It estimates that the industry can return to 7-9% annual Net Asset Value (NAV) growth and that they will see modest but steady growth in wireline and sequentially stronger media performance.
The top pick in the industry belongs to none other than Telus. This is a view we’ve long shared at Stocktrades. Telus has outperformed its Big Three peers over the past one, three, five, and ten year periods.
Outside of Quebecor which has trounced the big three in terms of growth, Telus has been the most consistent and has grown revenue at a 5% clip over the past handful of years. In comparison, BCE and Rogers have only averaged 1.25% and 0.74% annual revenue growth over the same period.
Looking forward, Telus is expected to post mid-to-high single digit growth rates and analysts have a one-year price target of $30.41 per share. This implies ~10% upside from today’s price.
According to RBC “there is no other company in our coverage that has as many potential sources of upside to our NAV than Telus". They list broader FTTH coverage, lower churn, and enhanced CAPEX flexibility heading into Fiscal 2023 as key benefits of its $1.5B accelerated 2021-2022 capital program.
Telus (TSX:T) accessing sub-industries
Furthermore, it highlights Telus Agriculture and Telus Health as well positioned to grow margins. One of the most overlooked aspects of Telus is the company’s exposure to sub-industries like agriculture and telehealth.
Much like they did with Telus International, it would not surprise me if the company unlocked this value by spinning out these two as separate, publicly-traded entities down the road.

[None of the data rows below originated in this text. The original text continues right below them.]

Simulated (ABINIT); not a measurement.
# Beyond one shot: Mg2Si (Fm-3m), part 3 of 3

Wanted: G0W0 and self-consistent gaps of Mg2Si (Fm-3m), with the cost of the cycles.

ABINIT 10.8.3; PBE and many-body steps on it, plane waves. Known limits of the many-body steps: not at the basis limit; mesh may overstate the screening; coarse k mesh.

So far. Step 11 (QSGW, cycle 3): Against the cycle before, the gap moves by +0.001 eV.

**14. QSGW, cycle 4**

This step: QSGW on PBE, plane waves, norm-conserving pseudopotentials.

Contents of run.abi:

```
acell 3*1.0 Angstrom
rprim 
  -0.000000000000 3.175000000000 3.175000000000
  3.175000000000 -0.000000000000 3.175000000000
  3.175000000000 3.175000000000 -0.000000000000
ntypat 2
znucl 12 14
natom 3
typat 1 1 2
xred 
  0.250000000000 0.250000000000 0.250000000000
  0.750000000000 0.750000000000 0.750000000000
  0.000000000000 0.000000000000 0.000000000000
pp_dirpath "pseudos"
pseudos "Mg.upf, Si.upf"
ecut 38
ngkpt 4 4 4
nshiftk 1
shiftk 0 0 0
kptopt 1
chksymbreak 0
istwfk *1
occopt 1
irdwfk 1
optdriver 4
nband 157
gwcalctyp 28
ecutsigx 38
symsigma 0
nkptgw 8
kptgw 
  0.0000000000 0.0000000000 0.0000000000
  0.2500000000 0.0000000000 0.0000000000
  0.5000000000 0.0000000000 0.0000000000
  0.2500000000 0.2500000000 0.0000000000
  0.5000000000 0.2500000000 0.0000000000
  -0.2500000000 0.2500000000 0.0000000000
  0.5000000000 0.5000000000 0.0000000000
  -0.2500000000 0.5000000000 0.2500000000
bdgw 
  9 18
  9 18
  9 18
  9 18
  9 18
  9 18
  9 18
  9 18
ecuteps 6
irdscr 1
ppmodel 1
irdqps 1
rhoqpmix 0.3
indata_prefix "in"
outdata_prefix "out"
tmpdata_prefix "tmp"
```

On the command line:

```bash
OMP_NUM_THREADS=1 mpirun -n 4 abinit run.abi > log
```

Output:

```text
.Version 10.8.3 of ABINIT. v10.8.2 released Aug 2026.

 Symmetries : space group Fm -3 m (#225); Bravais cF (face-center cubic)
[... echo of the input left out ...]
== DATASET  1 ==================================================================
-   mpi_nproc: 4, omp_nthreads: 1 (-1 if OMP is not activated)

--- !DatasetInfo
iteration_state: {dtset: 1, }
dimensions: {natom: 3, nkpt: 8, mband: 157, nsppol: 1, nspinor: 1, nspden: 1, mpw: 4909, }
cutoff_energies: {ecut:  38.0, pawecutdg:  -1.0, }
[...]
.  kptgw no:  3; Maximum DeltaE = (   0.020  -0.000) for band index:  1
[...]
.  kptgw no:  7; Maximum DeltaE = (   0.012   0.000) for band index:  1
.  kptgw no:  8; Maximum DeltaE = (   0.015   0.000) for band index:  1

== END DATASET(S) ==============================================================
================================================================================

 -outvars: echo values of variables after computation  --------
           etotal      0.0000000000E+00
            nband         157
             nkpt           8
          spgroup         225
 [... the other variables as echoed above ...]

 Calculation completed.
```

Finally, it is worth noting that Telus is a Canadian Dividend Aristocrat that has achieved 17-years of consecutive annual dividend growth. This is the longest streak among its peers and the 5YR annual rate of 7.1% is 200 basis points higher than that of BCE. Rogers went through a period of dividend stagnation and lost its Aristocrat status a number of years ago and is no longer considered a premium dividend growth stock.
The good news? Telus is expected to maintain this pace of dividend growth (7-10%) through the end of 2022. The company usually announces its dividend growth targets in three-year periods, so investors should get insight into future dividend growth expectations once this current three-year period is close to an end.